[PATCH seastar v1] memory: reduce small_pool vulnerability to fragmentation further

2 views
Skip to first unread message

Avi Kivity

<avi@scylladb.com>
unread,
Aug 26, 2017, 4:44:57 PM8/26/17
to seastar-dev@googlegroups.com
small_pool tries to allocate large-ish spans to reduce waste due to bad
packing. However, if large spans aren't available, we fail allocation.

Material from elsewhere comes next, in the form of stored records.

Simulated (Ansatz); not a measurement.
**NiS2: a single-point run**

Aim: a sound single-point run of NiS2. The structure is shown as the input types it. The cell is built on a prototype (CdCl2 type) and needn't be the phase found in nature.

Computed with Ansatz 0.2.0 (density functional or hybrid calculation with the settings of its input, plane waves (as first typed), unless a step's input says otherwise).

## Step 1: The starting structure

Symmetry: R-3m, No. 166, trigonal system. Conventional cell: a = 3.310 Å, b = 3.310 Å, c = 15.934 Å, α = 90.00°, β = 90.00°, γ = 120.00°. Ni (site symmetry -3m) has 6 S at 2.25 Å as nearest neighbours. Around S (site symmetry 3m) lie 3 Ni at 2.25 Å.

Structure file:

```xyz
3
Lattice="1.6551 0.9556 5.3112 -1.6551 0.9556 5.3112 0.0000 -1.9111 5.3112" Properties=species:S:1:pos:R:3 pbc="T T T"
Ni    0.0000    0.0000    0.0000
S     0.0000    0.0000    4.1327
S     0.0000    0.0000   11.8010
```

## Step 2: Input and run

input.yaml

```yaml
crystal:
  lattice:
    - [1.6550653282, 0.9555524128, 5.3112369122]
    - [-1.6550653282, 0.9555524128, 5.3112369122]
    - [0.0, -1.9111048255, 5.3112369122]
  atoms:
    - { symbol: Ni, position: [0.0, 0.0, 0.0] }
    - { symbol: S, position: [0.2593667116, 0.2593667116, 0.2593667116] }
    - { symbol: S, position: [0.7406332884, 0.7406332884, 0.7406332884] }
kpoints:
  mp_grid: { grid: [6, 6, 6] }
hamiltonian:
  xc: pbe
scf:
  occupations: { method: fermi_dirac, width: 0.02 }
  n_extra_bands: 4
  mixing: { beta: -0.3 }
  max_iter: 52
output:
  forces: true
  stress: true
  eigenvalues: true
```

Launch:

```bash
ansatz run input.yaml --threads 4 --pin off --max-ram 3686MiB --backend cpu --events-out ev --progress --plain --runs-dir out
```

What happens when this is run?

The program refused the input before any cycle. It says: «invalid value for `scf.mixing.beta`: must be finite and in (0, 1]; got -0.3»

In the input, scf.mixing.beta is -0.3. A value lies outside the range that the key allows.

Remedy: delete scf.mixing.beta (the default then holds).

Improve this by giving small_pool a second chance: if allocation fails,
try again with a smaller span, just large enough to hold at least one
object.
---


Note: untested

core/memory.cc | 51 ++++++++++++++++++++++++++++++---------------------
1 file changed, 30 insertions(+), 21 deletions(-)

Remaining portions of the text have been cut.